Keep your remote team running smoothly with 3 focus areas.
Inspired by:
Aleksey Savkin, CEO at BSC Designer
So you've been remote for a while now. Your team seem to be doing well, but it's hard to tell.
To assess how effective your team is while remote, here's where the 3 D’s of Effective Distributed Teams comes in:
1. Discipline 2. Dialogue 3. Documentation
Let’s dive into how you can get a gauge for what’s working and what needs some attention.
Start by giving a pass ✅ or fail ❌ your team for each of these questions:
1. Delivery: Are they reaching goals on time? Look out for: Ignored deadlines on your project management tool.
2. Self-management: Are they managing their time independently? Look out for: Team members consistently report missing personal deadlines in stand ups.

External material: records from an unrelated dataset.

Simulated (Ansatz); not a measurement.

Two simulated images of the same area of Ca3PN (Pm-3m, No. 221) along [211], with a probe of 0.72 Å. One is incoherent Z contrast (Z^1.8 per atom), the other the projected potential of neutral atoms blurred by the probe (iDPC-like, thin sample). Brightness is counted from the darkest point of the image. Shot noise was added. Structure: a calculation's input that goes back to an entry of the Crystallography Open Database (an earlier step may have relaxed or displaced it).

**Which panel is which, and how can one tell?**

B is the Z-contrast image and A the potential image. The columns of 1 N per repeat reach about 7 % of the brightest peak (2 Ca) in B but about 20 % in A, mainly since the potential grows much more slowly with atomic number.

3. Work/life balance: Are they switching off when not working? Look out for: Lingering on Slack late into the evening.
For each question, list 2-3 reasons your team passed or failed. Keep that list handy. We’ll come back to it.
Pass ✅ or fail ❌ on these:
1. Feedback: Are they giving and receiving feedback without prompting? Look out for: Your team come to you before going to peers directly
2. Clarity: Are they clarifying ambiguity? Look out for: Collaborative tasks are often derailed by minor miscommunications.
3. Risk awareness: Have they raised blockers and issues early? Look out for: Scope-creep happens on nearly every project.
Write down 2-3 reasons the passed or failed again.
Your final 3 questions to pass ✅ or fail ❌ are:
1. Briefings: Is everyone clear what they have to do when work is handed over? Look out for: No visibility on where projects stand and what needs to be done.
2. Knowledge sharing: Is your team building on learnings? Look out for: Mistakes are repeated.
3. Written communication: Are they getting what they need asynchronously? Look out for: Too many meetings drain people’s time to execute.
List 2-3 reasons they passed or failed for this section as well.
You should have a solid list of what your team's doing well, and not so well.
It’s important to have both because while you try to fix problems, you don't want to lose what’s working in the process.
Next choose: • 1 thing you’ll praise to reinforce that it continues; • 1 thing you’ll improve
Agree on this as a team and come up with initiatives to work on.
Do this once a week, for the next month, and watch your team's effectiveness steadily improve.